A Train Ride Into The Bowels Of Your Imagination

Simon & Garfunkel - A Sound-Poem On the Underground Wall (Musicina Blender Mix)

Here’s a tune that still grabs me after 40 years. (Like most Baby Boomers attending college in the late 60’s, S&G were in high rotation on the dormroom turntable).  The song is a quick sketch, and portrays an introverted, aspiring graffiti artist, trying in the simplest way possible to “make his mark”. The tune ends with the killer line, “To seek the breast of darkness and be suckled by the night.”

For this mix, I used the live 1970 S&G recording of the tune, mixed with a few bars of Pat Metheny’s “Last Train Home”, blended with a hodgepodge of field recordings that I’ve collected through the years.  Trying to provide an ambient context to the lyrical Paul Simon-penned folk tune.

Posted 3 years ago

Rehab (Winehouse) vs Sidewinder (Sample)

Rehab (Musicina Blender Sidewinder Mashup)

Here’s Ms. Amy Winehouse, fronting Joe Sample’s “Soul Committee” band, layering her hooky hit on top of The Sidewinder, a classic jazz tune, originally done by Lee Morgan in 1965. Sample’s recording comes from the awesome 1994 disc Did You Feel That?, which was the most “Crusader-like” effort since the band’s dissolution in the 80’s. (And yes, Sample has reformed the band for a few tours within the last few years.) Dig the groove, y’all.

Posted 3 years ago

Peter Gabriel vs. Derek Trucks

Lovetown/Volunteered Slavery (Musicina Blender mashup)

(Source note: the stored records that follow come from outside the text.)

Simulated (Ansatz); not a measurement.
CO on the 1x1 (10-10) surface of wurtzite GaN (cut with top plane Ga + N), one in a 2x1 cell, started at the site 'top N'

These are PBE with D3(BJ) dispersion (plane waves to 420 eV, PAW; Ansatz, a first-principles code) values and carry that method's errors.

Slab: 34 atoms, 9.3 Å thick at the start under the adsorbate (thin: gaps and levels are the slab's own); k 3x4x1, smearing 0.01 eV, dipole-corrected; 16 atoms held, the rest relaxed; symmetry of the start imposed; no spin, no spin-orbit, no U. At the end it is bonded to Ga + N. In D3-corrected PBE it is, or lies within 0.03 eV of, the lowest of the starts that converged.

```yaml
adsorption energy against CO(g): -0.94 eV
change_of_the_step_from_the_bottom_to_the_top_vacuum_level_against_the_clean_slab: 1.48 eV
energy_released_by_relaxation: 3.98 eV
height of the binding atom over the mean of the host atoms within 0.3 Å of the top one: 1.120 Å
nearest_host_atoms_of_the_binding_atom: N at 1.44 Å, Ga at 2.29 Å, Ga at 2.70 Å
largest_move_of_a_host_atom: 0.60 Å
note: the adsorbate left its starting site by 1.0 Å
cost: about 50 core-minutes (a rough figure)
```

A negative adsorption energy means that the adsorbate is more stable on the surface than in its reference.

I was wallowing for a while with a bunch of song combinations that just didn’t seem to come together. It was nice to finally stumble into these two songs, which click together really well (for reasons all its own). Once I began the mix, I fell way deep into the rabbit hole.

This cool Peter Gabriel tune was initially released on the soundtrack of Jonathan Demme’s Philadelphia. Volunteered Slavery was written and first recorded by the legendary Rahsaan Roland Kirk. You can find the Derek Trucks Band version on their brilliant Songlines disc.

Posted 3 years ago

Elvis the Queen

Elvis Presley / Queen / Louis Jordan - Crazy Little Cruel Thing Called Caldonia

I once won a karaoke contest a few years ago, singing Crazy Little Thing Called Love. I picked the tune because I had just visited Graceland in Memphis and was in a real “Elvis” mood. The tune by Queen always reminded me of something that Elvis would’ve done. And it also seems remarkably similar to Don’t Be Cruel. To really get the boogie woogie feel of it all, I went to the source—the great Louis Jordan recording of Caldonia, from the 1940’s.

Posted 3 years ago

Finally Together - Steely Dan and Horace Silver

Song For My Father/Ricki Don’t Lose That Number (with guest star Rickie Lee Jones)

This remix has been on my mind for a while; I finally got down to it and “put it in the blender”. Steely Dan’s biggest hit single was a blatant “expropriation” of Horace Silver’s Song For My Father. Both songs are now classics in their respective genres. It just seemed the right thing to do to mash em up together, I tried to give the mix a “live concert” flavor by adding Willis Conover’s introduction to Horace at the 1958 Newport Jazz Festival. And it wouldn’t be right not to include a little interlude from Rickie Lee Jones to connect those cultural dots.

A few weeks ago I was talking to long-time jazz record guy Dick LaPalm, who told me that Horace is very ill. This mix goes out to him, his wonderful musical spirit, and his great recorded work, which will endure.

Posted 3 years ago

Brazilian Wonderwall - Ryan Adams vs. Baden Powell

Canto de Wonderwall (Musicina Blender Mashup)

I discovered the Oasis tune Wonderwall basically by osmosis many years ago, when it used to seep loudly out of my teenager’s closed-door bedroom stereo. A few years back while drifting around online, I heard a terrific acoustic version by Ryan Adams, from a 2003 EP called Love is Hell.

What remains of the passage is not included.